The kid had never shot a gun with a wooden stock. I had never thought about it before, but I was taken aback to realize that it’s entirely possible to grow up in the 21st century shooting nothing but plastic stocked rifles, shotguns, and handguns. The new generation of shooters thinks plastic is a normal stock material and that wood is weird, outdated and obsolete. It doesn’t make me feel old, just sad.

I guess synthetic stocks make sense on rifles, since their imperviousness to moisture means stocks won’t warp, swell, shrink, etc over time and affect how the rifle shoots. In shotguns, I think synthetic stocks are overrated, necessary only on a very few guns, and they are ugly to boot. Our fathers and grandfathers hunted in tough conditions and shot wood-stocked guns, most of which they were able to hand down to us in one piece. Even dinged up by years of hard use, those guns look good in a way no plastic-stocked gun ever will.

And, there is no way a plastic – excuse me, synthetic – stock costs as much to make, fit and finish as a wooden stock, yet we still pay $1500 for the latest, greatest plastic-stocked semiauto. Synthetic stocks don’t scratch easily, it’s true, but if they are ugly in first place, who cares if you can’t scratch them? It’s not like you can make them any uglier. And while it is true that they are tougher than wood, they are not unbreakable.

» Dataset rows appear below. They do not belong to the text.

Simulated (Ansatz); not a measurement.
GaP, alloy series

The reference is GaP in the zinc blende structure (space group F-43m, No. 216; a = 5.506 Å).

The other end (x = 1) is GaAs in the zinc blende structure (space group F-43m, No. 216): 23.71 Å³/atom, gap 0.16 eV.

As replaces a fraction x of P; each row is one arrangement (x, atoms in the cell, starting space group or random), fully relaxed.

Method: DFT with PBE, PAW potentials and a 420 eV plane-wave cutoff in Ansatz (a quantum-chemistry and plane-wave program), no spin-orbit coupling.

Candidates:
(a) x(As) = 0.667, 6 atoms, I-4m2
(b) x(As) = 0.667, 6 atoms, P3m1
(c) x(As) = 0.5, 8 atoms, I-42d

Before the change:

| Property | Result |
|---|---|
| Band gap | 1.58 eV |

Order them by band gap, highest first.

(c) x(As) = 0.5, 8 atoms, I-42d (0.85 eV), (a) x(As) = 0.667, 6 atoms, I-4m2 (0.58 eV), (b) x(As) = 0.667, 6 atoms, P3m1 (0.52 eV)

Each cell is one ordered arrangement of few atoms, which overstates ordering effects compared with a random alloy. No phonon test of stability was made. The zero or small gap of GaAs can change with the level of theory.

In one way, synthetics are inferior to wood stocks when it comes to handling the elements: the buttstocks are much more likely to take in water when you dunk them than are wooden stocks. A couple of weeks ago, just to do it and because there were cameras rolling, I threw a Mossberg 930 into a pond.* As the gun settled in to the mud you could see a stream of bubbles running out of the juncture between the stock and the pad as the hollow stock filled with water. You don’t have to throw a synthetic stocked gun in the water to get the insides wet either, just dipping it every once in a while can be enough. That water can rust an action spring or its tube if you don’t remove the pad and make sure everything is dry in there periodically. Wood stocks, which are solid except for the stock bolt hole drilled in the middle, don’t take on water as quickly or easily.

Enough already. I have already started rebelling against plastic stocks and weeding out the synthetic stocked guns from my cabinet and replacing them with wood-stocked guns. Not even great wood necessarily, but wood. The B 80 in the picture is one of those new acquisitions, and I hope you will agree it looks better in a dead-duck still-life than any black or camo gun might.
I am keeping a few plastic guns. The black Beretta 3901 that’s been my main duck gun for the last few years is too good a gun to replace. Likewise I have an 870 Express Super Magnum that has been thoroughly worked over inside and out by Rob Roberts Gunworks. It, too, gets to stay. And my other 870 super magnum is my turkey gun, and it’s a keeper, although I’ll put it on the bench in reserve if I can find the right wood stocked gobbler gun to hunt with. But, the black Beretta 391? Gone. The black 20 gauge 1100 and 870? Both gone, all three replaced with wood stocked guns. A wood-stocked gun just feels right when I pick it up.

*I pulled it out after a few minutes, took it all the way apart, dried it, cleaned it, and shot it. It was fine. No Mossbergs were harmed in the making of this blog post.